Replace Text in a Stream: String Replace
Let’s first look at the “simple, inefficient buffering” from the
YARP documentation. In this method we just read the stream into a string
and use string.Replace
to do the work and write the result to the output:
What is the best way of doing this and how will it perform?
using var reader = new StreamReader(input, leaveOpen: true);
var original = await reader.ReadToEndAsync(cancellationToken);
var replaced = original.Replace(oldValue, newValue, comparisonType);
await using var writer = new StreamWriter(output, leaveOpen: true);
await writer.WriteAsync(replaced);
Ordinal vs Linguistic Comparison
When using string.Replace
you need to make two decisions: do I care about the
casing and do I care about linguistic meaning of the strings. We already
stipulated that we care about the casing. But what does the other choice mean?
- Ordinal: compare the raw bytes of the string
- Linguistic: compare the meaning of he string, either using a specific culture or the rules defined in the ‘invariant’ culture
Now the difference between these two options is explained in the documentation, but if your’re a more practical learner like me, you can see how both options behave in the following examples.
Sorting
var chars = new [] {"a", "b", "å", "c"};
var ordinalSort = chars.Order(StringComparer.Ordinal);
Assert.That(ordinalSort, Is.EqualTo(new[]{"a", "b", "c", "å" }));
var invariantSort = chars.Order(StringComparer.InvariantCulture);
Assert.That(invariantSort, Is.EqualTo(new[] { "a", "å", "b", "c" }));
Comparing with the ordinal method, the å
is placed after the c
because
the value U+00E5
is larger than U+0063
.
Comparing
var separated = new string(['a', '\u030a']); // u030a = ̊ aka COMBINING RING ABOVE
var single = new string(['å']);
Assert.That(separated.Equals(single, StringComparison.Ordinal), Is.False);
Assert.That(separated.Equals(single, StringComparison.InvariantCulture), Is.True);
Characters with diacritics can be written as one character or as the
combination of the base character and the diacritic character.
Linguistically å
(U+00E5
) is the same as a
(U+0061
) combined with
̊
(U+030A
).
But the first is just one character and the second is made up of two
characters. And that is not the same when using ordinal.

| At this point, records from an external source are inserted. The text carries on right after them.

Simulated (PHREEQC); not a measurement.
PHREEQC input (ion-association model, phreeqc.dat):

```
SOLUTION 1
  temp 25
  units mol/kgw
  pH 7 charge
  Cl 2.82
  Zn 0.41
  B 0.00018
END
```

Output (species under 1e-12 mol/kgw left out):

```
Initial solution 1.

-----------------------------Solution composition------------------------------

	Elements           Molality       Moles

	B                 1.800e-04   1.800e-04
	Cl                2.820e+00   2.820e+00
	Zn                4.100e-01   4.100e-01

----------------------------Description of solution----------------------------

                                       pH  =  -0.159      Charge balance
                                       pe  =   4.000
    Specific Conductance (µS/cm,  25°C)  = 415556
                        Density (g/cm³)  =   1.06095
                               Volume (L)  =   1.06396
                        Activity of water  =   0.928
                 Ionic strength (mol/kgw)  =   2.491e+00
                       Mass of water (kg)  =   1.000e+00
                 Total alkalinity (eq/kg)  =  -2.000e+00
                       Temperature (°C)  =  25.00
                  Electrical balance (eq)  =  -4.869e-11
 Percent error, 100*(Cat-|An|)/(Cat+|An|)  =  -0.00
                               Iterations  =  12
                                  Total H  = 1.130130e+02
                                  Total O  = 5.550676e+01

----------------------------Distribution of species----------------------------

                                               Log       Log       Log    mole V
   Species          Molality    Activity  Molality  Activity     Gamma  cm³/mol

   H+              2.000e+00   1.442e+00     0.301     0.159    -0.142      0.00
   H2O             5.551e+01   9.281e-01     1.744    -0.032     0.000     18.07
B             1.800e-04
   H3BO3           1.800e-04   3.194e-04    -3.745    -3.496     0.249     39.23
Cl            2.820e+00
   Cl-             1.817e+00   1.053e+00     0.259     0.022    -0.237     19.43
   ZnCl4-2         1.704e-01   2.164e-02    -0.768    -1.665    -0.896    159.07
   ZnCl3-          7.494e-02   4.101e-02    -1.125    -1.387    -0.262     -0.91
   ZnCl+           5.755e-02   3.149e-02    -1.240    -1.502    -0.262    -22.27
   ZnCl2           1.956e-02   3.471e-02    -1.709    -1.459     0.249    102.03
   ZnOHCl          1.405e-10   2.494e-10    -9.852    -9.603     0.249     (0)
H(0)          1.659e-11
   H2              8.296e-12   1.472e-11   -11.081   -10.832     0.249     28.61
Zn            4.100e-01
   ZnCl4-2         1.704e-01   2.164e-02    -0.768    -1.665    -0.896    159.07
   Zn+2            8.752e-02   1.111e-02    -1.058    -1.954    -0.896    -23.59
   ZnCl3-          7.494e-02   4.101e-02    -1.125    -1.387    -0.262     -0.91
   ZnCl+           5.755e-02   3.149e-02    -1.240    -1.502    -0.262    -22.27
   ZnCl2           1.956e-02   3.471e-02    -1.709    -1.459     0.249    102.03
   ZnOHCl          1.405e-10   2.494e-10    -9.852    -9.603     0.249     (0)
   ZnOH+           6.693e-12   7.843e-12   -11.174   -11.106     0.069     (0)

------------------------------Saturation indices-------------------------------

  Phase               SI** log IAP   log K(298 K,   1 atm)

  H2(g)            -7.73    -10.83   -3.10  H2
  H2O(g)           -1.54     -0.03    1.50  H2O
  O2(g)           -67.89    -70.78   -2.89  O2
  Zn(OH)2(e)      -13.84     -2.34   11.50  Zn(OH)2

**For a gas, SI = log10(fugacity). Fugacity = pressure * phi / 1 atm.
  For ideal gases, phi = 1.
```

Basically: ordinal is how computers would compare characters and linguistic is how humans would do it.
Benchmark
Now how do these options perform?
Method | Mean | Error | StdDev | Median | Ratio | RatioSD | Gen0 | Gen1 | Gen2 | Allocated | Alloc Ratio |
---|---|---|---|---|---|---|---|---|---|---|---|
StringReplaceOrdinalIgnoreCase | 10.363 ms | 0.3083 ms | 0.8944 ms | 10.292 ms | 1.00 | 0.00 | 1281.2500 | 1250.0000 | 453.1250 | 17.05 MB | 1.00 |
StringReplaceOrdinal | 9.532 ms | 0.1889 ms | 0.3309 ms | 9.561 ms | 0.88 | 0.06 | 1218.7500 | 1156.2500 | 390.6250 | 12.19 MB | 0.71 |
StringReplaceInvariant | 581.109 ms | 14.2111 ms | 40.3144 ms | 571.019 ms | 56.28 | 6.32 | 1000.0000 | 1000.0000 | 1000.0000 | 20.17 MB | 1.18 |
StringReplaceInvariantIgnoreCase | 654.296 ms | 37.7361 ms | 110.0780 ms | 623.615 ms | 63.69 | 13.64 | 1000.0000 | 1000.0000 | 1000.0000 | 20.18 MB | 1.18 |
Unsurprisingly, the more complex option takes way longer than the simple byte comparison. But for all options memory usage is quite hight.
Since our scenario is focussed on replacing URLs in a stream, we don’t need the
extra complexity of linguistic comparison. OrdinalIgnoreCase
is a good fit.
We’ll take that as the baseline for further tests.